Luciano Berio
Voci
Kim Kashkashian viola
Vienna Radio Symphony Orchestra
Luciano Berio conductor
Robyn Schulkowsky percussion
Recorded November 1999, ORF Studio, Vienna; May 2000, Teldec Studio, Berlin
Engineers: Josef Schütz and Peter Laenger
Produced by Manfred Eicher
Voci (1984) was among the first works I ever heard by Luciano Berio (1925-2003), and one that affected me deeply from the first. Its inaugural gesture of bells and viola is not unlike the cadenza that introduces Ravel’s Tzigane in its unadulterated physicality. It rings in the air like the Sicilian street calls, lullabies, and folk music that inspired it. Kashkashian carries full orchestral weight in her bow, keening her way through epic travels. Fragmentary dances and incantations trade hands, carving circuitous paths around the piece’s elusive center. Its colorful blend of percussion, winds, and strings is a pastiche of rusticity that brims with almost excessive totality. This is not the careful revelry of the attentive archivist, but rather the unrest of the enraptured reinterpreter. In a fitting stroke of programming, producer Manfred Eicher includes five field recordings from the very regions that so entranced the composer. Of these, the lament is inescapably moving. After this dive into “agro-pastoral” authenticity, we return to land in Naturale (1985), which combines the composer’s own song recordings with viola and percussion. Though more than just a Voci redux, its effects are almost identical, drawn as they are from the same starting point.
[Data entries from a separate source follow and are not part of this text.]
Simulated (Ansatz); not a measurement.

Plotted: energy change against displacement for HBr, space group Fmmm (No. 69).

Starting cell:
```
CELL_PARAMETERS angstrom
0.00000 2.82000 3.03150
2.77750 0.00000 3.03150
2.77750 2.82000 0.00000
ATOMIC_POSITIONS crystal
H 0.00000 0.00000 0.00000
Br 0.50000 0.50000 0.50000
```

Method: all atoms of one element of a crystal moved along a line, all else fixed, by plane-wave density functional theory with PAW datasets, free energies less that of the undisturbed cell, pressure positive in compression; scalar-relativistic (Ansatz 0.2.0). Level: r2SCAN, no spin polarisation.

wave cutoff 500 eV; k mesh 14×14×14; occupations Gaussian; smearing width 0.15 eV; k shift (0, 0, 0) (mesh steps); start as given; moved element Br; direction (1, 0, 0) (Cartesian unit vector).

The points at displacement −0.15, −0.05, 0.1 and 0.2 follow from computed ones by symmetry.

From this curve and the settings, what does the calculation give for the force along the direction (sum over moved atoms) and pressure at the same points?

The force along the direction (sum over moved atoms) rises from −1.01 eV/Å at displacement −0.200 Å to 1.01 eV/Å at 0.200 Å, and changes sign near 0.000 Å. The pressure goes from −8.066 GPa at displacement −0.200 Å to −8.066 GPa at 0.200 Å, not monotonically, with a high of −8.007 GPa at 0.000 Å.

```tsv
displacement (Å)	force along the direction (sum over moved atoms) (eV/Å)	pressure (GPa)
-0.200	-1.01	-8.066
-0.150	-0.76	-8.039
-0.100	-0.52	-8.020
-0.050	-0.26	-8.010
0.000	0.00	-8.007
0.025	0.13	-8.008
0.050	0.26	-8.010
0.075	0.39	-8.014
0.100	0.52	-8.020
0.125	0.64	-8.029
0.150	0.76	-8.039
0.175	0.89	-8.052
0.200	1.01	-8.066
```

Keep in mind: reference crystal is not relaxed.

As Berio would have been the first to admit, the “cannibalization” process by which these strains made their way into his meticulous constructions remain free from romantic visions of preservation and speak to a process of linear progression in the continued search for new directions through the fusion of disparate paths. We can be thankful that some of those paths lead straight into our ears.